$\newcommand{\R}{\mathbb{R}}$ $\newcommand{\Cr}{C^{\infty}_c(\R^N)}$ Suppose we have two non-zero Borel measures on $\R^N$, labeled $\nu$ and $\mu$, and we have $1 \leq p, q < \infty$. Let $E \subset \R^N$ be measurable.
Is it possible to find a sequence $(\phi_n)_n \subset \Cr$ such that which converges to the characteristic function $1_E$ in both $L^p(\nu)$ and $L^q(\mu)$?
Context
I am reading a paper by El Hamidi and Rakotoson, and I am confused about one of the lines of reasoning that they present. They construct two measures $\nu$ and $\mu$, and then prove the following result (lemma 5, p.745):
For every $\phi \in \Cr$, we have: \begin{align*} \left( \int |\phi|^{p} d\nu \right)^{1/p} \leq C \left( \int |\phi|^{q} d\mu \right)^{1/q} \end{align*}
(Here, $C$ is a constant that depends on $\mu,\nu,p,q$, but not $\phi$, and the coefficients are renamed $p$ and $q$ for clarity).
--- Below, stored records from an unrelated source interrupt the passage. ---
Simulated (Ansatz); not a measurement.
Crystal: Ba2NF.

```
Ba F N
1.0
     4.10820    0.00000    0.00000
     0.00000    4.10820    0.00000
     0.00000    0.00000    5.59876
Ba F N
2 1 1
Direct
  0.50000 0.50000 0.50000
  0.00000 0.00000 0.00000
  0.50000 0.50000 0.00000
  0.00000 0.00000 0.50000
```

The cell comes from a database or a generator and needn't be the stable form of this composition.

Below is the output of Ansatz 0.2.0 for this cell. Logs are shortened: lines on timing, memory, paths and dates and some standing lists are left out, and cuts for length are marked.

Then, later on (proof of corollary 1 of lemma 5, p.749), they claim the following:
The [above inequality] implies that for all Borelian sets $E \subset \R^N$, one has: \begin{align*} \nu(E)^p \leq C \mu(E)^q \end{align*}
This result seems intuitive to me, but I can't figure out how to prove it. Since $\nu(E) = \int 1_E d\nu$ and similarly for $\mu$, it seems like the straightforward way to prove this would be to approximate $1_E$ by smooth functions, then take the limit. However, this would require an approximating sequence $(\phi_n)_n \subset \Cr$ which converges to $1_E$ in both $L^p(\nu)$ and $L^q(\nu)$.
My attempt
Using mollifiers, we can find a sequence $(\phi_n)_n$ which converges to $1_E$ pointwise almost everywhere, and which converges in every $L^p$ space with the Lebesgue measure. I would then like to use the Dominated Convergence theorem to show that this convergence is in $L^p(\nu)$ and $L^q(\mu)$. However, this would require that $\phi_n \rightarrow 1_E$ pointwise $\mu$- and $\nu$-a.e. We don't know this is true, since $(\phi_n)_n$ may not converge pointwise to $1_E$ on $\partial E$, and we don't know the "behavior" of $\mu$ and $\nu$.
We must assume that $\mu$ and $\nu$ are bounded on bounded sets. Moreover, if $p \neq q$, we must require $E$ to be bounded.
By corollary 4.2.2 of Bogachev's Measure Theory, we know that $C_c^{\infty}(\mathbb{R}^N)$ is dense in $L^{\max(p,q)}(\mathbb{R}^N, \mu+\nu)$. Then we can pick a sequence $(\phi_n)_n \subset C_c^{\infty}(\mathbb{R}^N)$ which converges to $1_E$ in this space. Then it is straightforward to show that for any $f \in L^1(\mathbb{R}^N,\mu+\nu)$, we have:
\begin{align*} \int |f| \; d(\mu+\nu) = \int |f| \; d\mu + \int |f| \; d\nu \ \geq \int |f| \; d\mu \end{align*}
From this we conclude that $\phi_n \rightarrow 1_E$ in both $L^{\max(p,q)}(\mathbb{R}^N,\mu)$ and $L^{\max(p,q)}(\mathbb{R}^N,\nu)$.
If $p = q$, we are done. Otherwise, pick some $R>0$ such that $E \subset B(0,R)$. Then pick a function $v \in C_c^{\infty}(\mathbb{R}^N)$ such that $v = 1$ on $B(0,R)$ and $v=0$ outside of $B(0,2R)$. By inclusions of $L^p$ spaces on sets of finite measure, we can compute that:
\begin{align*} \int_{\mathbb{R}^N} |v \phi_n - 1_E|^q d\mu &= \int_{B(0,R)} |\phi_n - 1_E|^q d\mu + \int_{B(0,2R) \backslash B(0,R)} |v\phi_n|^q d\mu \\ &\leq \int_{B(0,2R)} |\phi_n - 1_E|^q d\mu \\ &\leq C \int_{B(0,2R)} |\phi_n - 1_E|^{\max(p,q)} d\mu \\ &\leq C \int_{\mathbb{R}^N} |\phi_n - 1_E|^{\max(p,q)} d\mu \end{align*}
Thus we conclude that $v\phi_n \rightarrow 1_E$ in $L^q(\mu)$, and similarly for $L^p(\nu)$.